The reality is that mobile collaboration tools are already in the workplace.  That ever-present smartphone pinging you with new email and text message alerts is already enabling you to operate and collaborate no matter what your location.  The current generation of people entering the workplace for the first time have spent the last few years of their education with access to all types of smart devices.  In fact, in a recent report by Ericsson ( they identified that video traffic in 2013 accounted for around 35% of total mobile data traffic, but this number is expected to grow to more than 50% by 2019.  Whilst this statistic covers all types of video (real time and streaming) it highlights that users are extremely comfortable with accessing and viewing video on mobile devices.  Add in the familiarity of users today with consumer based video chat tools and it is natural that they will expect the same kind of instantly available, rich media collaboration tools in the workplace.   


This comfort factor with video collaboration and the ability to liberate it from being confined to a conference room is also reflected in the benefits that people are seeing from it.  In the past people would talk specifically about having a video conference - the use of the word “conference” automatically gets you thinking about a formal meeting, internal to an organisation, between traditional boardrooms and conference rooms.  That was how video communications was originally implemented, and the vast majority of benefits focused on cost savings, typically through a reduction in travel expenditure.  But now the ability to deliver video to just about any device (IP phone, desktop, smart device) means that people are now collaborating rather than conferencing, and the benefits being seen are evolving in a similar way.  Customers are now using video collaboration in business for topics as wide ranging as online buying, disaster recovery / business continuity and even remote inspection.  A recent survey conducted by Polycom and the industry analyst Wainhouse Research ( showed that 94% of respondents were using collaboration for productivity and efficiency gains.


The wide ranging benefits that video collaboration delivers, plus the almost mandatory demand for these tools across all devices by the latest generation of workers, means that organisations need to be considering how they implement this within their organisation if they haven’t already.  The top three things I would recommend any organisation to do as they start on this journey of mobile collaboration would be as follows:


  • Identify your use cases and user base: Learn who or which processes in your organisation will benefit from video collaboration the most. This will help identify what the most productive and cost-effective collaboration solutions will be. Find out which employees are involved in these processes and need to communicate with, from where, and how often, to establish the basic framework for collaboration within your workforce.
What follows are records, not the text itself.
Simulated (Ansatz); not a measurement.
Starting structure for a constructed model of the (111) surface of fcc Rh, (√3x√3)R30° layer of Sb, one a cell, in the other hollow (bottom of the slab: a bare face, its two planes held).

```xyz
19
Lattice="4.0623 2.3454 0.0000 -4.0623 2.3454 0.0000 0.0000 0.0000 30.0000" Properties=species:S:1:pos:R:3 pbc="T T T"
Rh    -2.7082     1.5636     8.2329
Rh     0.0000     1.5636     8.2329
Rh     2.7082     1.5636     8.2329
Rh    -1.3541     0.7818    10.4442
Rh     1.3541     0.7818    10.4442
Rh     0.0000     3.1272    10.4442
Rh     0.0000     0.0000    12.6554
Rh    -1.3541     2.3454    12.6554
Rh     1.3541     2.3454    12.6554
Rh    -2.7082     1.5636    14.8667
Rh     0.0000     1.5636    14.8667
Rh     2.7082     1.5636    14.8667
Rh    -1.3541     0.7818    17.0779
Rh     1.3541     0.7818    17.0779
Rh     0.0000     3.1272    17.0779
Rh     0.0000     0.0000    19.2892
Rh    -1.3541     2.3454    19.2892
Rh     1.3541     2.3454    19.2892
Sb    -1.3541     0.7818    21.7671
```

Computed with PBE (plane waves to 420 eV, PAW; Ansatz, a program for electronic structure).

  • Identify the most suitable types of mobile devices: A one-size fits all strategy for devices outside the conference room may not be suitable across all business functions. For instance, a teleworker may require a higher quality desktop solution, such as a video-enabled desk phone or laptop, whereas for a salesperson who is constantly on the move, a mobile or tablet device with a video application may be the right way.


  • Analyse network requirements: Will users be on-net or off-net?  Will they be coming in over a VPN or in the clear across the internet?  Answers to these kinds of questions will help determine the firewall strategy to implement video collaboration, along with any associated security requirements such as encryption.


Video collaboration, both fixed and mobile, delivers real benefits to all types of organisations and is rapidly becoming a “must have” for any workforce.  A little bit of forethought and initial planning can go a long way to help ensure that a video roll out is smooth, and delivers immediate benefits.